The classroom is a relic, left over from the Industrial Revolution.

Indeed, this is perhaps the most fundamental flaw of all education reform efforts in the past several decades, while at the same measure the most stubbornly – even vehemently – ignored. Go back and watch Waiting for Superman, for instance – the documentary widely heralded “to save public education.” You won’t find even a passing consideration in it of the most fundamental elemental of education: individual students and learners. Nor will you find any challenge to the past industrial-era mindset of education as a passive “conveyor belt”-like consumption of knowledge – in fact the documentary almost criminally perpetuates this destructive model, while ignoring a vast decades-old body of scientific research that proves that learning doesn’t happen this way.

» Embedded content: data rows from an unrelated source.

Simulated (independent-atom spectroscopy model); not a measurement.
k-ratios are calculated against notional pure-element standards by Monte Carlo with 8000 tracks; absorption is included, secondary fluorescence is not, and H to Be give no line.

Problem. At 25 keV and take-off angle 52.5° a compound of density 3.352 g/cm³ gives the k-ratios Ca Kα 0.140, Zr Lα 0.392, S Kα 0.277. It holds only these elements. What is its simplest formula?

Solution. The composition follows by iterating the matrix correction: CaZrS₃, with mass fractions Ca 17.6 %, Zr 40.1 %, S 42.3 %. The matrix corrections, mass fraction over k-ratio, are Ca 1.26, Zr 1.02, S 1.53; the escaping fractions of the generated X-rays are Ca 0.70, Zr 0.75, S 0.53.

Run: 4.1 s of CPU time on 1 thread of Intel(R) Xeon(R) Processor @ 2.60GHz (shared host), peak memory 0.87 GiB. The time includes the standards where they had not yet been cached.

Instead of considering this most basic element of education, Waiting for Superman – like so many education reform debates and efforts before it, and I’m sure many more to come – settles for skirting the issue and blowing around more hot air. It seems almost dogmatically fixated on the relatively superficial things in public education, like teachers’ unions and rubber rooms, student tracking and charter schools – incorrectly labeling these things as the root problems of (or, in some cases, solutions to) our system, without even stopping to consider whether it could be something more fundamental.

That’s the problem in the “education reform” world: We’re not lacking for magic answers, for solutions that we’re sure will “fix the system”. The thing is they’re useless, though, and will continue to be, so long as we avoid asking the right questions.